LOCAL PREVIEW View on GitHub

DynamoDB Basics — Comprehensive Reference

Audience: Developers, architects, and interview candidates who need a complete grounding in DynamoDB from first principles through production-ready patterns.


1. What Is DynamoDB?

Amazon DynamoDB is a fully managed, serverless, key-value and document NoSQL database built for any scale. It delivers single-digit millisecond latency at any throughput level, without manual sharding, schema migrations, or capacity tuning by default.

Property Value
Type Key-value + document NoSQL
Managed by AWS (no servers to operate)
Latency target Single-digit milliseconds
Durability Multi-AZ replication, 99.999% SLA
Consistency options Eventually consistent or strongly consistent
Scaling model On-demand or provisioned with auto-scaling
Max item size 400 KB
Max partitions Unlimited (managed automatically)

2. Core Concepts

2.1 Table

A DynamoDB table is the top-level container for data. Unlike a relational table, it does not enforce a fixed schema across all items. Every item in the same table can have different attributes, except for the primary key.

Table: customer-orders
  Item → { order_id: "ORD-001", customer: "alice", amount: 59.99 }
  Item → { order_id: "ORD-002", customer: "bob", amount: 12.00, promo: "SAVE10" }
  Item → { order_id: "ORD-003", customer: "alice", note: "gift", amount: 200.00 }

2.2 Item

An item is a single record in a table. It is a collection of attributes. Each item must include the primary key attributes. All other attributes are optional and can vary per item.

2.3 Attribute

An attribute is a named value stored in an item. Think of it as a field in a JSON object.

Supported Data Types

Category Types Notes
Scalar S (String), N (Number), B (Binary), BOOL (Boolean), NULL Most common building blocks
Set SS (String Set), NS (Number Set), BS (Binary Set) Unordered; no duplicates allowed
Document M (Map), L (List) Nested structures, similar to JSON objects and arrays

Number storage note: Numbers are stored as strings internally to avoid floating-point precision loss. All numeric comparisons still work correctly.


3. Primary Keys

The primary key is the single most important design decision in DynamoDB. It determines how data is partitioned, how it is retrieved, and what access patterns are efficient.

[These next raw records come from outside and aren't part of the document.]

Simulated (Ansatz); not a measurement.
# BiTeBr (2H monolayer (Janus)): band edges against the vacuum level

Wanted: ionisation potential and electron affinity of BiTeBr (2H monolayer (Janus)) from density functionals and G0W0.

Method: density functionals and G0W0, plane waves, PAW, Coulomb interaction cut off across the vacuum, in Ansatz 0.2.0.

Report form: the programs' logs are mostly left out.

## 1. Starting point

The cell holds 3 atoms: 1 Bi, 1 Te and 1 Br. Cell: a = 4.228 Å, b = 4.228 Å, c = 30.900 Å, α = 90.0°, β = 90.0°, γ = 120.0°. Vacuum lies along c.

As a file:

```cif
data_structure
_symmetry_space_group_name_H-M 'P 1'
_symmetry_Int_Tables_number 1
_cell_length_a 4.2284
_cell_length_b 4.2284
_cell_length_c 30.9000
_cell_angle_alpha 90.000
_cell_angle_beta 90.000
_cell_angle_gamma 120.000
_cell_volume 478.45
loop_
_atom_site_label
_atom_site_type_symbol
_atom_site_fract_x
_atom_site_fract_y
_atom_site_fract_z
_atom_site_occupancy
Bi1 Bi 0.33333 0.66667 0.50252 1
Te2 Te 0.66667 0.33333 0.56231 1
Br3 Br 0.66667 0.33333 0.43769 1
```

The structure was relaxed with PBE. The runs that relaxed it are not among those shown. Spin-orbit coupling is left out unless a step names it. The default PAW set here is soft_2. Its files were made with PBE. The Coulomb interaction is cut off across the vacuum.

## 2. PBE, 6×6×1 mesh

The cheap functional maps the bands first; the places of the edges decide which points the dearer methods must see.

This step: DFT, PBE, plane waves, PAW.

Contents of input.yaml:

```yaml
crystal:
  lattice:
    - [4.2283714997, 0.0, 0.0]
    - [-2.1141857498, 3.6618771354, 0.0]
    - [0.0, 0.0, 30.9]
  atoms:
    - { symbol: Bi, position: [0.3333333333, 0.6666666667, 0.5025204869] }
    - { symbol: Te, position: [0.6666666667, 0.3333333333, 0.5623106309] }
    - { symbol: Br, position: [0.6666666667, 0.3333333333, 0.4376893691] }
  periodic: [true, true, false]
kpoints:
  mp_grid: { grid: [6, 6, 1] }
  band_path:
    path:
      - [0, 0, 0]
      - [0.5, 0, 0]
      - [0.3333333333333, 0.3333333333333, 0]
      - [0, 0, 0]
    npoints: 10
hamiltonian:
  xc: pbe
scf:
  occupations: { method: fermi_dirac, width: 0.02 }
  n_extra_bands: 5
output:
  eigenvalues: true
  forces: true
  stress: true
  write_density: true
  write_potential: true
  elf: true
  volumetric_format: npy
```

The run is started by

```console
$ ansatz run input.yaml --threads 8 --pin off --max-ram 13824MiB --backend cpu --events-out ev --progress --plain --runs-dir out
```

3.1 Simple Primary Key (Partition Key Only)

Only a partition key is defined. Each item must have a unique partition key value.

PK = user_id
  "user123" → { name: "Alice", email: "alice@example.com" }
  "user456" → { name: "Bob",   email: "bob@example.com" }

Good for: Lookups where you always know the exact key. GetItem by user ID is the canonical example.

3.2 Composite Primary Key (Partition Key + Sort Key)

Both a partition key and a sort key are defined. Items with the same partition key are grouped together and sorted by the sort key. This is the most powerful and most commonly used key design.

PK = user_id  |  SK = order_date
  "user123"  |  "2024-01-01"  →  first order
  "user123"  |  "2024-03-15"  →  second order
  "user456"  |  "2024-02-10"  →  another user's order

Good for: Time-series data, hierarchical relationships, one-to-many relationships, ordered retrieval within a group.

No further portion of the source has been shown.